I know, ew, Brussels sprouts. Hear me out.
While visiting home this summer, I had a transcendent experience at Merchants (the restaurant formerly known as Teller’s) in Lawrence, Kansas. I can’t even claim responsibility for stellar ordering since someone else at the table chose the appetizers. Like most sane people, I don’t usually jump at the chance to eat Brussels sprouts. These changed my life though, and I vowed then and there to figure out how to recreate them.
A quick Google search landed me on The Baker Mama’s recipe for Crispy Asian Brussels Sprouts, which happens to be inspired by a restaurant dish as well. A few test runs later I came up with this sweeter and tangier version that more closely resembles what they serve at Merchants.

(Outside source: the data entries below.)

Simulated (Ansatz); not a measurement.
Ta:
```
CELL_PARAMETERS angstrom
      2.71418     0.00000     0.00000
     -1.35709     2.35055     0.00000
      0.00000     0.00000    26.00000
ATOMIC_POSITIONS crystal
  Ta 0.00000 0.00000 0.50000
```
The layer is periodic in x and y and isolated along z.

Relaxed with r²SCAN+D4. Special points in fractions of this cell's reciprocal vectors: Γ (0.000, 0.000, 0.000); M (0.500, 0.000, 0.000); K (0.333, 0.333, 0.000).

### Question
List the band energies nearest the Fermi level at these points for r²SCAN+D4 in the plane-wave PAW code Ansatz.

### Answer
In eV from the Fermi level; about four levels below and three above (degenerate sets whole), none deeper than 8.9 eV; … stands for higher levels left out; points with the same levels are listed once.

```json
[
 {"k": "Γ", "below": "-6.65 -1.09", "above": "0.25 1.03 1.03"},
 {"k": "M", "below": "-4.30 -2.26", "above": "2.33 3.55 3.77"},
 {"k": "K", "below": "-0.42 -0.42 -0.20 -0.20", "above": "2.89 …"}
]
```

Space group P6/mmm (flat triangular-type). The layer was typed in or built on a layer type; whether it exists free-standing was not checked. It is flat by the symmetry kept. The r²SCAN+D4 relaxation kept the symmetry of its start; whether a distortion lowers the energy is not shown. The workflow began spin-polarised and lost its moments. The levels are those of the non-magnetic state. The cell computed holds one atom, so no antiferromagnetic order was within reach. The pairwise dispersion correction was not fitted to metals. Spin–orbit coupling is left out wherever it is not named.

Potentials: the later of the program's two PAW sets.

(vegan, gluten free, naturally sweetened, nut free—I defy anyone to come up with a reason not to eat these)
- 1 pound or 15-20 Brussels sprouts
- 3 tablespoons soy sauce
- 3 tablespoons dark or amber pure maple syrup (if using light or traditional substitutes for maple syrup, 1-2 T)
- 1/2 tablespoon sriracha
- 2-3 tablespoons lemon juice
- 2 garlic cloves, minced
- ~6 dried apricots, sliced thinly
- Preheat oven to 400°. Cut the base off of the Brussels sprouts and chop them in half. Rinse and dry. Toss with oil on a rimmed cookie sheet before putting in the oven. Cook 30 min, stir once halfway through. You want them to get a little charred, but keep an eye out and don’t let them burn.
- Reduce remaining ingredients over medium heat.
- Sift through the Brussels and remove any over-charred (read: burnt) loose leaves.
- Toss the sprouts in the sauce and enjoy!